Romeo and Juliet (2013)

1 1/2 Stars (out of 4)

Fortune's Fool

By Jeffrey M. Anderson

To put it plainly, Carlo Carlei's version of Romeo and Juliet is the worst Shakespeare movie adaptation I've ever seen. Admittedly I've not seen all of them, but I've seen more than twenty, and this one is the worst. It did not help at all that Oscar-winning screenwriter Julian Fellowes (Gosford Park) adapted the screenplay.

It's like an "After School Special" about the captain of the football team, rather than a brooding, lovestruck poet. As Romeo, Douglas Booth looks like a handsome jock, beloved by all, who has never had a day's trouble in his life. And as Juliet, the Oscar nominee Hailee Steinfeld -- who was so good in True Grit -- seems too young for the part. In actuality, she is the right age to play Juliet, but she seems too young. Her face is young, and to see her character entertaining stirrings of passion for Romeo is kind of disturbing. Together they have a distinct lack of chemistry that leaves a most noticeable hole in the movie.

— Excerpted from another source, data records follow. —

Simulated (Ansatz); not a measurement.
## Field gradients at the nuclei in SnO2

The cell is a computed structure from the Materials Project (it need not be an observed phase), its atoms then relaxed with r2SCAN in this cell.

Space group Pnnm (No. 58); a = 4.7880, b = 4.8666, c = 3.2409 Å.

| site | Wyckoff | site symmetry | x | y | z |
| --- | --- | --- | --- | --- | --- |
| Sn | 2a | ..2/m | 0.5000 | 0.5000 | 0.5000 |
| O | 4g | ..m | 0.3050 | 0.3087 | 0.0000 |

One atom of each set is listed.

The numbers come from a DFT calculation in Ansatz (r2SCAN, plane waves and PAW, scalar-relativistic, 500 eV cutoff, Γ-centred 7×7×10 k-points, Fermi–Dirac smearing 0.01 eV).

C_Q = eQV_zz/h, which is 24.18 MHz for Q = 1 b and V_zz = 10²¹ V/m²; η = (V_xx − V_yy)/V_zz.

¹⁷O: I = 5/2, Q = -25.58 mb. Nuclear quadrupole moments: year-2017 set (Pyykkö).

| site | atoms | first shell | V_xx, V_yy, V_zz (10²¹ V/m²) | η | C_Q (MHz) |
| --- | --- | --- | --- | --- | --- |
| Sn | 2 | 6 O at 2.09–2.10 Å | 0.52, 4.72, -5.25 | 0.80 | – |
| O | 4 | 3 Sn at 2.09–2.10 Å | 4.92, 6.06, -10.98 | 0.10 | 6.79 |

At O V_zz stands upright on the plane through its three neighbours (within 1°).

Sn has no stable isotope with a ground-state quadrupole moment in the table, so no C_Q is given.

Director Carlei, who mostly makes TV movies in Italy, was last seen Stateside with the kids' movie Fluke (1995). He approaches Shakespeare timidly and flatly, attempting moments of awe when viewing the lovely costumes and ornate sets, but these moments simply don't work. There's no awe here. The pace is just even enough to make the play seem slow, even if you know the story by heart.

The other young actors also do not fare well, especially Christian Cooke as Romeo's pal Mercutio, who just comes across as a total jerk. The veteran actors seem out of place. Stellan Skarsgard as the prince of Verona seems to be wondering just what he's doing there, and while Paul Giamatti tries his best -- and could have been great -- as Friar Laurence, the poor rhythm of his scenes, as well as his interactions with inferior actors, cause his attempts to sink.

Historically, Romeo and Juliet has received the highest box office grosses of all Shakespeare movies. Specifically, Franco Zeffirelli's 1968 movie and Baz Luhrmann's 1996 movie are the two most popular Shakespeare movies to date, as near as I can tell. I expect that young novices to the Bard will rush out and see this new one, which is a depressing thought. They'll likely be turned off to this stuff for the rest of their lives.